Understanding Trump supporters? (op-ed)

I saw a political ad.  In big bold letters it said: Understanding Trump Supporters
 

That’s a bold statement.  Are the advertisers suggesting they understand every reason behind Trump’s “support”?  I doubt it.  The reasons are as numerous as Democratic voters that defected. 
 

One writer, a white liberal, reasoned the election was a repudiation of the left, specifically black and brown identity politics, and white identity politics emerged. 
 

But that’s not to be confused with racism. 
 

Many of these whites voted for Barack Obama twice so their backing of Trump wasn’t a backlash against a black president.  They were recoiling from constantly being accused of racism. (During the Democratic primary candidates were interrupted on stage, heckled, and shouted down by protesters whose only stated aim was to “shut the election down”, one candidate even made a public apology for saying “all lives matter” … But no one will single out and discuss the contributions this counter productivity made to the Democratic party’s defeat.)
 

But the advertisers would deny these reasons exist because “Trump supporters” are easily understood by a single mindedness they have gone through great lengths to expose.
 

Now, the ad has a portrait of former President Lyndon B. Johnson.
 

President Johnson signed The Civil Rights Act of 1964, The Voting Rights Act of 1965, launched the “War on Poverty” and the “Great Society” programs, but President Johnson’s image wasn’t to promote his record, it was to underscore social progress under a Democratic presidency, and to suggest “Trump Supporters” have blocked progress.

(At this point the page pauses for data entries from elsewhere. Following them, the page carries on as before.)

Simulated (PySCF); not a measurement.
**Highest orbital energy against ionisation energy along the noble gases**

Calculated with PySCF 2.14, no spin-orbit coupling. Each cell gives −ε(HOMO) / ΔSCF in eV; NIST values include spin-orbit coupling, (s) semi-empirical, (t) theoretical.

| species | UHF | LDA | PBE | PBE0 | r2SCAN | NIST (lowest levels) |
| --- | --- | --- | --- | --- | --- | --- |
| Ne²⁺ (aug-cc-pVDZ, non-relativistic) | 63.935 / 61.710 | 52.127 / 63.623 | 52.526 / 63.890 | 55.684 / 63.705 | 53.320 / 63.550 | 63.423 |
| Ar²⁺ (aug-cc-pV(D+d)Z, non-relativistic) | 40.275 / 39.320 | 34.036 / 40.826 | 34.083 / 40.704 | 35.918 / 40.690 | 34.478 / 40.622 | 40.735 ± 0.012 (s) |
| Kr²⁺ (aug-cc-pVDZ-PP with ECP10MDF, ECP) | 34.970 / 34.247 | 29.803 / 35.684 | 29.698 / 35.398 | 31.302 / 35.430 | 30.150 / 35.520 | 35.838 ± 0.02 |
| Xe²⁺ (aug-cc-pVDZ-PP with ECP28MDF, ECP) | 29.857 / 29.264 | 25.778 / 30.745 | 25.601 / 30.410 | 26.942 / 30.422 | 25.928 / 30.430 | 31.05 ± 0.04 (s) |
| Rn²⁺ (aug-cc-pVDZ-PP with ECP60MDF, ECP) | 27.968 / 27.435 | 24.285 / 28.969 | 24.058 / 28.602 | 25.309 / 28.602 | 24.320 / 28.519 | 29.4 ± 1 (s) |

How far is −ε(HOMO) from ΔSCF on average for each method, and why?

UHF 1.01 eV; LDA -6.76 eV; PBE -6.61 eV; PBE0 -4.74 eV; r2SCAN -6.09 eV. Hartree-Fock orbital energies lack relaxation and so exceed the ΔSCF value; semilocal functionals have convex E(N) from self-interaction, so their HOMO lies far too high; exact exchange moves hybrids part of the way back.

Then the ad states: LBJ was once asked why poor and middle class Republicans vote against their own interest, and Johnson said, “If you can convince the lowest white man, he’s better than the best colored man, he won’t know you’re picking his pocket.  Hell, give him someone to look down on and he’ll empty his pockets for you.”

In other words, “Trump supporters” are a monolithic group so thoroughly convinced of their white superiority they will dismiss their own economic interest to make sure it doesn’t disintegrate.

Another bold statement, but the ad is a bold face fabrication.

The quote doesn’t match the question because LBJ was never asked that question.  The question is made up to superimposed present day politics onto the past.  All of LBJ’s political career, except for the presidency, he was a member of the Southern bloc of segregationist Democrats and the economic conditions of Republicans was not a political concern for representatives of the old Confederacy because these states weren’t red at the time. 

The LBJ quote is accurate, but it was an off the cuff remark made to his staff about racial epithets on protest signs held by whites while traveling through Tennessee when he was vice president.

The entire ad is dishonest. 

There’s a factual question and answer that’s more suitable to go beside LBJ’s image and could make a good advertisement in the future for candidates with checkered pasts. When LBJ was president a reporter asked him how could he explain his sudden passion for civil rights when he has never shown much enthusiasm for the cause, and LBJ said, “Most of us don’t have a second chance to correct the mistakes of our youth. I do and I am.” 

I hope the advertisers get a second chance.